These are the questions that  Bernard Goldberg addresses in his book BIAS.  In 1996, Goldberg wrote an op-ed piece in the Wall Street Journal in which he accused the major television network news programs of a liberal bias in their reporting of news.  This article, critical of his employers among others, was impolite and imprudent, Goldberg admits, yet it needed to be written since his internal efforts to bring this to light had been ignored.

This bias is nothing conspiratorial; according to Goldberg, “we don’t sit around in dark corners and plan strategies on how we’re going to slant the news.  We don’t have to.  It comes naturally to most reporters” (from the op-ed article linked above).  This bias is simply denied as being existent, that the views being expressed are balanced and neutral and ought to be acceptable to every normal American.  If they are indeed being presented in a balanced and neutral fashion, then the charges are without merit; if, however, it can be shown that bias in favor of certain political interests consistently exists in the delivery of the news, it should be recognized by the network executives, reporters, and the general public as coloring the ability or willingness of these agencies to report the unfiltered truth.  As it turned out, these news networks, who pride themselves on prying into everyone else’s business and ferreting out dirty laundry, did not appreciate Goldberg’s accusation and exposure.  He soon found himself out of a job and ostracized by his former friends and associates at CBS who proceeded to label him a right-wing ideologue, simply by having raised the question and proposed the accusation.

After describing his ousting from CBS and the vindictiveness with which he was treated, Goldberg describes the television report which raised Goldberg’s own awareness of this bias and compelled him to write the article.  The bias was expressed in the February 8, 1996 CBS Evening News segment “Reality Check” in phrases such as “flat-tax scheme,” “economic elixir,” and “wackiest flat-tax promise” in describing Steve Forbes flat-tax proposals that year.  The reporter, Eric Engberg, then interviewed three economists who all opposed the flat tax.  There was no representative of the affirmative side; this seemed like a rather large imbalance to Goldberg.  He rightly points out the uproar if a network reporter had referred to Hillary Clinton’s health care program as “wacky.”

Further, according to Goldberg, this sort of double standard is rampant.  He cites as another example, the coverage of the Clinton impeachment trial in 1999, when the senators were signing their names in an oath book, swearing impartiality and fairness.  As each came forward, Peter Jennings identified each, taking care to label each conservative senator, but only mentioning the names of the liberal ones, as if the viewing public needed to have them identified and warned of dangerous views.  Liberal politicians and organizations (such as NOW) do not need to be labelled because, Goldberg contends, the media elites do not view them as liberal, but as reasonable,middle of the road moderates, the same as themselves.

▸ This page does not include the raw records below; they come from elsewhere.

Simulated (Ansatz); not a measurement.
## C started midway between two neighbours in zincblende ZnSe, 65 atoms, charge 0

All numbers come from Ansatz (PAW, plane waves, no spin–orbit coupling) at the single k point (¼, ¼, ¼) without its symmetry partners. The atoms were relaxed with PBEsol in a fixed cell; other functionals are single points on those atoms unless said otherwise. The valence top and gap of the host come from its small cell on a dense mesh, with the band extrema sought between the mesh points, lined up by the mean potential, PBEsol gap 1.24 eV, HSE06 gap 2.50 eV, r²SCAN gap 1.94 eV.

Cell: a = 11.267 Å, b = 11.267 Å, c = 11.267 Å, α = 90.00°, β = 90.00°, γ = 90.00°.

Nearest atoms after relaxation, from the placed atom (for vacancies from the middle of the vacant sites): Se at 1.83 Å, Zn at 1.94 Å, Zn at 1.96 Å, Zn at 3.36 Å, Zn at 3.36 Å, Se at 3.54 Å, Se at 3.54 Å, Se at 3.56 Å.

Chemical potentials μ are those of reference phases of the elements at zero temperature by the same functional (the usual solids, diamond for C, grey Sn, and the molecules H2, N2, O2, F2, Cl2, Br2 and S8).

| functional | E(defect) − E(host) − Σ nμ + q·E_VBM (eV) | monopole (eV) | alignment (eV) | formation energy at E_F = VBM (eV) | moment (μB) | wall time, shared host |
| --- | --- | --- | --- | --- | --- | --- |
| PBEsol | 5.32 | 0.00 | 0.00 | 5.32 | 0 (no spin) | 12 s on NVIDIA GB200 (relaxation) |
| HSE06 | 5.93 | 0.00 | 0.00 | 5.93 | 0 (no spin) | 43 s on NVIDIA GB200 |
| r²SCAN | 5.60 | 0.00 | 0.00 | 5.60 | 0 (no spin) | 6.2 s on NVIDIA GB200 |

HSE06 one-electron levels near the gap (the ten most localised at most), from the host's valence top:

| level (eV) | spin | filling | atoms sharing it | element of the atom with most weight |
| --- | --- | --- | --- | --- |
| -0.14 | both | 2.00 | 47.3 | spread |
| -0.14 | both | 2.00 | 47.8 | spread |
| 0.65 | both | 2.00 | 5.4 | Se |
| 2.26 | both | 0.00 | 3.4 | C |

Goldberg gives many other examples of one-sided reporting and liberal slant, but the overarching conclusion seems to be that the big problem may not be that there is bias, but that it is denied and presented as a balanced view.

I found this book to be fairly compelling in its presentation and in the examples cited.  As I do not have the resources to fact-check his research, I presume them to be correct.  Does this acceptance of Goldberg’s contentions of liberal bias definitionally make me a ultra-right-wing conspiracist?  Well, I don’t have on a tin-foil hat yet; besides, as it is said, just because you’re paranoid doesn’t mean they aren’t out to get you, right?

(BIAS, A CBS Insider Exposes How the Media Distort the News, by Bernard Goldberg, Perennial Publishing, 2003.)